Welcome to the new column, "Pushing the Envelope," that I'll be writing for Mailing Systems Technology. I'll use this space to muse on current postal events, hot-button issues in the mailing industry and the broader policies and strategies that shape this nation's postal system. As you may have noticed from past articles, I'm likely to make a reference or two to sports and/or popular culture, while hitting home the importance of a viable U.S. Postal Service. It's a serious topic, but it doesn't mean the writing has to be boring. You can't change someone's mind if you can't get him or her to read your opinion.

I did not start my career in the Postal Service, so I can't claim to bleed postal blue. But I've spent the past 14 years covering the mailing industry, first as Editor of Business Mailers Review newsletter and then as Vice President of the Association for Postal Commerce. I recently started my own communications company, where I continue to write about postal issues. So I have a good sense of what's happening, what's important and why we need to pay attention. Maybe I don't officially bleed postal blue, but I caught the postal bug, and it runs through my veins. I am sure this is true for many of you, too.

Most of you care deeply about the industry you work in. You want and need the Postal Service to grow and flourish. For many companies, such as direct mailers, catalog companies and other retailers, the Postal Service's success is necessary for their health. Some of you might work for companies that don't see themselves as being in the "mailing business" at all - banks, utilities, insurance companies, colleges and universities or other organizations where "mail" is an ancillary activity. Your job is to get the mail out the door every day at the lowest possible cost and with the best possible service. An efficient and effective Postal Service is needed for these companies as well. So, we all share the common bond of wanting and needing a successful U.S. Postal Service.

In many ways, I feel like we are all part of a big postal family; sometimes a bit dysfunctional, other times critical of each other - but always caring about the overall system. I am not so naïve as to think that we are completely altruistic. Mailers need to keep the interests of their companies in mind when making mailing and shipping decisions. But the overall success of the Postal Service is something the entire industry supports. How we get there, well, that's the hard part.

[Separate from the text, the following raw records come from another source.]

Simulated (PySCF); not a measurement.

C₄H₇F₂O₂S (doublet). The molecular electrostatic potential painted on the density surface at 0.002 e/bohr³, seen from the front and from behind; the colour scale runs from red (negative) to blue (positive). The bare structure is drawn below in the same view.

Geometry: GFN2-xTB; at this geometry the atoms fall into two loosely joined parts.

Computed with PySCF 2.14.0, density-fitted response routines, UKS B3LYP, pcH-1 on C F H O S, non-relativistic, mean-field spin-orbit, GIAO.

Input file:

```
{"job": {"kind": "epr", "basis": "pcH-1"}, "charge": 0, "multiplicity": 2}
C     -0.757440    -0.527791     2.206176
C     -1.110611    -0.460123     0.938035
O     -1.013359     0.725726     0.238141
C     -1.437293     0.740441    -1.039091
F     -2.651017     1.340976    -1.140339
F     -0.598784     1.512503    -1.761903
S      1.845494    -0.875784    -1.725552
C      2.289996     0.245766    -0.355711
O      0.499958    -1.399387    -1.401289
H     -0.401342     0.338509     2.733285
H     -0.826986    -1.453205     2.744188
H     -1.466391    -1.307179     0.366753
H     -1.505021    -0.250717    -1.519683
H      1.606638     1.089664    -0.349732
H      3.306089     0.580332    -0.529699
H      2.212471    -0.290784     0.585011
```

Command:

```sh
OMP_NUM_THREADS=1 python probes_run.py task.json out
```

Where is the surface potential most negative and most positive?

As we work our way through this difficult economic period, the challenges this industry faces are even greater. The USPS is no longer in a steady growth mode. Some argue that it has already fallen into a "shrinking mode." I'm worried the USPS cannot "grow the business" sufficiently to recover the expected losses in volume and revenue over the next few years. That doesn't mean it shouldn't try. It must try. And we need to help. As its partners, and as companies with a vested interest in a successful postal system, we have to find ways to pave a path to success. We'll disagree sometimes. We'll ague and bicker. But we'll care, so we won't stop trying. Just like a family.